Natural Language Processing (NLP) is a field of data science/AI that involves analyzing text and language data. This assignment aims to create a simple language model and gain insights into the application of probability to text data. The main objective is to load and tokenize the Berkeley Restaurant dataset, introduced in the “Speech and Language Processing'' book by Jurafsky. The following are the main steps involved in the assignment:
- Load and preprocess the dataset provided. Tokenize the text and keep
only actual words while removing disfluencies such as “uh” and “uhm”. Add special tokens to indicate the beginning of each sentence (e.g.,
</s>
). - Count the words and report the size of the vocabulary. Also, report the number of sentences in the dataset.
- Read the chapter on N-grams and generate figures 4.1 and 4.2 for bigram counts. The figures do not have to be exact.
- Calculate the joint probability for at least five sentences (with vocabulary in the dataset) using bigrams.
- Repeat step 2 using trigrams. Observe if the estimates have changed.

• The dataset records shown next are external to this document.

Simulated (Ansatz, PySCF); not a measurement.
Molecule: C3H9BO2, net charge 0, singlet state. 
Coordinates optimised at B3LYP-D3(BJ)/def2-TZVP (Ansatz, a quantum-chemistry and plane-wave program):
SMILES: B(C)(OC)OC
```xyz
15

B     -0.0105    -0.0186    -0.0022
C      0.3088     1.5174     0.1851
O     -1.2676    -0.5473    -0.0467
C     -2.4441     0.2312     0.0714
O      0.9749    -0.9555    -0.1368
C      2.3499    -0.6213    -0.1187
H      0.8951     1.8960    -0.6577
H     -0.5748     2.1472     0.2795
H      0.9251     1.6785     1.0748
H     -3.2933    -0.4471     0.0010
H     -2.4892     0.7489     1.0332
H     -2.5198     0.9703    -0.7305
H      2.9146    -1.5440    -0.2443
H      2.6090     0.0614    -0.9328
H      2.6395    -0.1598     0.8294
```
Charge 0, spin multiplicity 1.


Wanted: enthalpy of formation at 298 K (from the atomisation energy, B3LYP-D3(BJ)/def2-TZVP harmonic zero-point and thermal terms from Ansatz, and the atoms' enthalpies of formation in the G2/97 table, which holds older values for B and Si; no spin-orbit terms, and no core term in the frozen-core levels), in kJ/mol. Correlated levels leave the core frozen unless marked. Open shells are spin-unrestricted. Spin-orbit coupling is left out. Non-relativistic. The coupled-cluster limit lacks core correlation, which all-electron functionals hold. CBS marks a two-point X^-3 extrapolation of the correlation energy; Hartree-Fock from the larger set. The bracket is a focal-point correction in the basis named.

- Submit the code or pdf of the program and output. The program should be able to run.
Python packages such as nltk will be used to accomplish this task. The N-gram model will be used to build the language model, and the joint probability will be calculated using the counts.
The final submission will include the code or pdf of the program and output. The program should be able to run without any errors. Failing to submit a program that runs will result in no credit being assigned.